Danny Singer: Winter

At State Gallery until November 30

Winter, Danny Singer's new exhibition at State Gallery, reveals some intriguing parallels with the Stephen Shore show at Presentation House. In a video work and five panoramic photographs of the main streets of small Saskatchewan towns, the Edmonton-born, Vancouver-based Singer makes use of strategies similar to Shore's, relating especially to photo-conceptualism and the New Topographics. His still images thread long lines of vernacular architecture across the flat Prairie landscape, stitching together social, economic, and geographic complexities, past and present.

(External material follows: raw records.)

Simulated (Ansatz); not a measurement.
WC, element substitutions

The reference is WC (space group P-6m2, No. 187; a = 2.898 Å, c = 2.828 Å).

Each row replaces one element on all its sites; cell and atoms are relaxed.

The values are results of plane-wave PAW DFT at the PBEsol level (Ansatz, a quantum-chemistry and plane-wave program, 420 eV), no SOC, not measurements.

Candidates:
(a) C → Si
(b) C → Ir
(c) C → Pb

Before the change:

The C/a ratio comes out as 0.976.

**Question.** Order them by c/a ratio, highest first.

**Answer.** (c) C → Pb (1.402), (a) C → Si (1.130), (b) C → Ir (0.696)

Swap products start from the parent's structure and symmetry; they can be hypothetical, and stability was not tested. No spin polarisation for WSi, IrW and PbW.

Singer's subject matter and subtle use of colour inevitably recall Shore's Main Street, Gull Lake, Saskatchewan, August 18, 1974. The cumulative record of individual structures also evokes Ed Ruscha's landmark 1966 photo book, Every Building on the Sunset Strip. These precedents place Winter in relationship to past and current photo-based art, both local and international. Singer's images are not detached, but lay poetic claim to the landscape. His grandparents, he wrote in an earlier statement, were pioneers in Alberta and Saskatchewan. A strong sense of place finds its way into his photographs.

As with his earlier series of summery small-town streetscapes, Singer has digitally assembled many dozens of individual images into his winter panoramas, broadened the foreground, and eliminated most references to what stands on the opposite side of the road. The exaggerated horizontal format (the ink-jet prints on view are typically about 48 centimetres high and five or six times as wide) demands close viewing, moving from one end of the image to the other. (Singer has likened this process to driving slowly through each town.) Such viewing is rewarded by little symphonies of visual detail: white paint peeling from weathered facades; tire tracks in packed snow; frost on unheated windowpanes; winter grime on cars, vans, and ubiquitous pickup trucks; steeples, flagpoles, street signs, faded advertisements; strings of unlit Christmas lights; pumpjacks and grain silos on the distant horizon.

Part of what Singer is documenting here is the long, white grip of winter on the Great Central Plains and the way Canadian identity is hooked to climate and geography. Part is the cadence of rural architecture within the landscape, and part again is the passing of the small Prairie town. Many of the buildings and businesses depicted are shut down, boarded up, or in states of transition or dereliction. Signage reveals failed attempts to either centralize or diversify. In Singer's lovingly depicted Saskatchewan towns, prospects are as short and uncertain as the vistas are wide and clear.